Response to a Question on American Involvement in South Vietnam, President Kennedy's News Conference, February 7, 1962

Source: The Pentagon Papers, Gravel Edition, Volume 2, p. 807

President Kennedy's News Conference, February 7, 1962, Public Papers of the Presidents, Kennedy, 1962, p. 121:

Q. "Mr. President, there seems to be some doubt, at least on the local level and in the region where this is going on, as to the right of the American people and the rest of the world to know the extent of the battle in South Vietnam. Could you tell us, sir, what the situation is there? How deeply are we involved in what seems to be a growing war and what are the rights of the people to know what our forces are doing?"

THE PRESIDENT: "There is a war going on in South Vietnam, and I think that last week there were over 500 killings, and assassinations and bombings and the casualties are high. As I said last week, it is a subterranean war, a guerrilla war of increasing ferocity. The United States, since the end of the Geneva Accord, setting up the South Vietnamese government as an independent government, has been assisting Vietnam economically to maintain its independence, viability and also sent training groups out there, which have been expanded in recent weeks, as the attacks on the government and the people of South Vietnam have increased.

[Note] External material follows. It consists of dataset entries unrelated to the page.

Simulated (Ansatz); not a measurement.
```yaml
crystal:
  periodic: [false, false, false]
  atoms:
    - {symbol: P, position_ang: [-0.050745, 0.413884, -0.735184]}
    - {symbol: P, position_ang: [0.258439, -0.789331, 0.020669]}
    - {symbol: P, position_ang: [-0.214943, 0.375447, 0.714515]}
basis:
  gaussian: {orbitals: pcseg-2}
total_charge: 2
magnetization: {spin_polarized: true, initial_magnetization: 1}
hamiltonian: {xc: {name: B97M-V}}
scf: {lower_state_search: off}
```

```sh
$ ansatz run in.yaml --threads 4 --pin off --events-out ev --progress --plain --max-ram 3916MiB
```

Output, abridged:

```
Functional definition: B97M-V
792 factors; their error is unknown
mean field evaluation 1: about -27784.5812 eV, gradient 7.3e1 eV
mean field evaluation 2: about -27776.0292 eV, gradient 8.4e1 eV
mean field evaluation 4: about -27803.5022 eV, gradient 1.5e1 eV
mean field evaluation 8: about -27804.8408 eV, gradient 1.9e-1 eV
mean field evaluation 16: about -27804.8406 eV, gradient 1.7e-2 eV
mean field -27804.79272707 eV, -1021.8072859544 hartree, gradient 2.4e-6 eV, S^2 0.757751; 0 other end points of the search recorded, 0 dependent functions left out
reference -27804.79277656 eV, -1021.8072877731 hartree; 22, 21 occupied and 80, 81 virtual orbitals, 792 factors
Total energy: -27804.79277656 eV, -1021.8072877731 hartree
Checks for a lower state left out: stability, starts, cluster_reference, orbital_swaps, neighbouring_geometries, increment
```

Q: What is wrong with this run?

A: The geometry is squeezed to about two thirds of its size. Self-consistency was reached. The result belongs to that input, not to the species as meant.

"We are out there on training and on transportation, and we are assisting in every way we properly can the people of South Vietnam, who with the greatest courage and under danger are attempting to maintain their freedom.

"Now, this is an area where there is a good deal of danger and it is a matter of information. We don't want to have information which is of assistance to the enemy and it is a matter which I think will have to be worked out with the government of Vietnam which bears the primary responsibility."